Several general elections scheduled early next year including in India, Thailand and Indonesia have complicated the timeframe of a deal that will open markets in countries covering nearly half the world’s GDP.
A draft leaders’ statement on the RCEP seen by AFP said talks will be concluded next year, noting the urgency of reaching an agreement “given the current headwinds faced by the global economy”.
RCEP was given extra impetus after Trump pulled the US out of rival pact the Trans-Pacific Partnership (TPP). The TPP is still alive even without Washington, but RCEP is now the world’s biggest trade deal.
However, the Beijing-backed pact is much less ambitious than the TPP in areas such as employment and environmental protection.
The ASEAN summit, which formally opens on Tuesday afternoon, is expected to sweep in trade, maritime disputes and the Rohingya crisis.
Key world leaders including China’s Li, Russian President Vladimir Putin and Mike Pence — Donald Trump’s number two — are also in Singapore for talks foreshadowed by the China-US trade war and its ripple effect on global economies, particularly in Asia.
Pence is also expected to keep pressure on Beijing over its growing aggression in the South China Sea.

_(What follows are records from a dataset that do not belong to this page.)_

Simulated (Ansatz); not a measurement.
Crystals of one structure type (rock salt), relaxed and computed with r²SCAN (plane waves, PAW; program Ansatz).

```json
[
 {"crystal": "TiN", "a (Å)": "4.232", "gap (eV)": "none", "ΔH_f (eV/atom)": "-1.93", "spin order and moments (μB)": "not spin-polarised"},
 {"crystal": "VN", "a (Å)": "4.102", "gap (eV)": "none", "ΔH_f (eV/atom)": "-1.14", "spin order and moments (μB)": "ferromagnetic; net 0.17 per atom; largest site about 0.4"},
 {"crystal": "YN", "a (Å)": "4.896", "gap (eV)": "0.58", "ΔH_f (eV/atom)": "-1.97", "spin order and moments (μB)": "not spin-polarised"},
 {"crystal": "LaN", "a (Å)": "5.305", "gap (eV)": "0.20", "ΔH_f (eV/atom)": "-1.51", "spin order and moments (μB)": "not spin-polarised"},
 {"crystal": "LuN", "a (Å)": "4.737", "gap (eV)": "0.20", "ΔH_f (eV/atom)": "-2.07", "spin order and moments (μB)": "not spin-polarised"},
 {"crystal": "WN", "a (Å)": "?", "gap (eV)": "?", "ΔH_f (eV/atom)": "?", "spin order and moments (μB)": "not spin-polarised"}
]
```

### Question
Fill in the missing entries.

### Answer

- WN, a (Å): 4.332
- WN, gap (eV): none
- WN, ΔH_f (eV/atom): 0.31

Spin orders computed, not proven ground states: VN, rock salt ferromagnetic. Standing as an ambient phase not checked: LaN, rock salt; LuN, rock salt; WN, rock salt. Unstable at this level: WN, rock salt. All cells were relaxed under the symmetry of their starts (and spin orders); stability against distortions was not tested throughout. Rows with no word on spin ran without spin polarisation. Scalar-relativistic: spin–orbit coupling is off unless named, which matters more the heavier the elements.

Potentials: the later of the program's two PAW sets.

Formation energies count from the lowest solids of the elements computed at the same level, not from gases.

Myanmar’s de facto leader Aung San Suu Kyi is also in Singapore and is likely to face intense scrutiny over her country’s treatment of the Rohingya minority, particularly from Muslim-majority nations at the summit.
Amnesty International on Monday stripped Suu Kyi of its highest honour, citing her “indifference” to the atrocities committed by Myanmar’s army against the group.